Step 3: Select the MaxCompute source table

Parameter

Description

Source Object Type

The default value is MaxCompute Table.

Project

The MaxCompute project that contains the data to synchronize.

Schema

The schema within the project.

Table

The table to synchronize.

Filter Condition

Filters which rows to synchronize—equivalent to the WHERE clause in SQL. For partitioned tables, the system generates this automatically; you can modify it as needed. To use dynamic values, define variables in the format ${ParameterName} and configure them in the Run Configuration tab.

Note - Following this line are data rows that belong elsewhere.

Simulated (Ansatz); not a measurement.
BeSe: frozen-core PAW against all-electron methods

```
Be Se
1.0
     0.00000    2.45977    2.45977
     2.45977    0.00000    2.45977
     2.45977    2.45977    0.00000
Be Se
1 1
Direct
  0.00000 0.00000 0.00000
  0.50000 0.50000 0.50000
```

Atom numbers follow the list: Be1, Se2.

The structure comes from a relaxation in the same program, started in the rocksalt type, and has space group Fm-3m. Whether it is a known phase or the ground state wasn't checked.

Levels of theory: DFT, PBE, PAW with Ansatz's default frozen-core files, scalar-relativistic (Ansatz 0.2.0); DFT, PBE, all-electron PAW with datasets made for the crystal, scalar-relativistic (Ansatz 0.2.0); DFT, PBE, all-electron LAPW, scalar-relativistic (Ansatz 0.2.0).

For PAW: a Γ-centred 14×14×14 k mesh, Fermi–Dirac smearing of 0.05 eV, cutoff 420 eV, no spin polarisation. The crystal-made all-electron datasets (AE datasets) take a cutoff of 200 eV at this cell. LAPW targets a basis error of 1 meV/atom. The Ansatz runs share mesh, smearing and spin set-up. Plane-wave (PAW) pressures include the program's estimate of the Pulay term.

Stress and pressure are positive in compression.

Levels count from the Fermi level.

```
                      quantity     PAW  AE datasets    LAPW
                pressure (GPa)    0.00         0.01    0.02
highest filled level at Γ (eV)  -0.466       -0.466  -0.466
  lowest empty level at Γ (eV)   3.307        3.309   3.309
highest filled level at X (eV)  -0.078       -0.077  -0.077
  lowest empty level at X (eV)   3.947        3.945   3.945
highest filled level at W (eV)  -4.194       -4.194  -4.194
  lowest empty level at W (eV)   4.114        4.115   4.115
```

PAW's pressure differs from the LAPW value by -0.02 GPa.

Step 4: Configure the Hologres destination table

Parameter

Description

Instance

Populated automatically from the data source selected in step 2.

Database

Populated automatically from the data source selected in step 2.

Schema

The schema to which the Hologres Internal Table belongs.

Table

The name for the Hologres Internal Table. See table naming behavior below.

Synchronization Field (under Field)

The fields to include in the synchronization and their data types in the destination table.

Partition Configuration

The partition key fields for the destination table.

Index Configuration

Index settings for faster queries. See index options below.

Table naming behavior

If a table with the same name already exists in Hologres, the behavior depends on the table type:

Table type

Existing table exists

Behavior

Non-partitioned

Yes

Hologres deletes the existing table and all its data, then creates a new table.

Partitioned

Yes

Hologres keeps the existing table and data, and creates a new partition sub-table for the incoming partition value.

An error occurs if the schema of the new table differs from the existing table.
Important

For non-partitioned tables, the existing data is permanently deleted before the new table is created. Verify the target table name carefully before running the task.

Index options

Under Index Configuration, set the following properties:

Option

Description

Storage Mode

The table storage format: row store, column store, or hybrid row-column store. Choose based on your query pattern.

Time to Live (TTL) (Seconds)

How long Hologres retains data before clearing it. The TTL starts from when data is first written. Default: Permanent.

Binlog

Whether to enable Binlog for this table. See Subscribe to Hologres binlogs.

Binlog Time to Live

Retention period for Binlog data. Default: Permanent.

Set Field Properties

Search for specific fields and configure their properties.

For full details on creating indexes, see CREATE TABLE.

Step 5: Configure advanced settings

In the Advanced section:

Parameter

Description

GUC Parameter

Configuration parameters required before importing data from MaxCompute. For supported parameters, see GUC parameters. Other SQL statements are not supported.

External Server

The default value is odps_server.

Step 6: Run the synchronization node

  1. In the Run Configuration tab, set the following:

    Parameter

    Description

    Compute Engine Instance

    The Hologres compute resource you have bound.

    Resource Group

    The resource group that passed the Connectivity Test when you bound the Hologres compute resource.

    Compute CU

    The number of compute units (CUs) to allocate for the task. Default: 0.25.

    Parameter

    If the filter condition contains ${ParameterName} variables, configure Parameter Name and Parameter Value here. The task replaces each variable with its actual value at runtime. For details, see Node scheduling configuration.

  2. Click Save, then click Run.

What's next

  • Schedule the node: To run the synchronization on a recurring basis, set a Scheduling Policy in the Schedule tab. See Node scheduling configuration.

  • Deploy to production: Click the image icon to open the deployment dialog. After deployment, the node runs on the configured schedule in the production environment. See Deploy a node.

FAQ

The synchronization task fails with a field data type mismatch.

Check that the data types in the Hologres destination table match the corresponding fields in the MaxCompute source table. A mismatch at configuration time causes the task to fail at runtime.

Data is inconsistent after synchronizing a single partition.

Check the filter condition for the source partition. An incorrect filter condition is the most common cause of partial or mismatched partition data.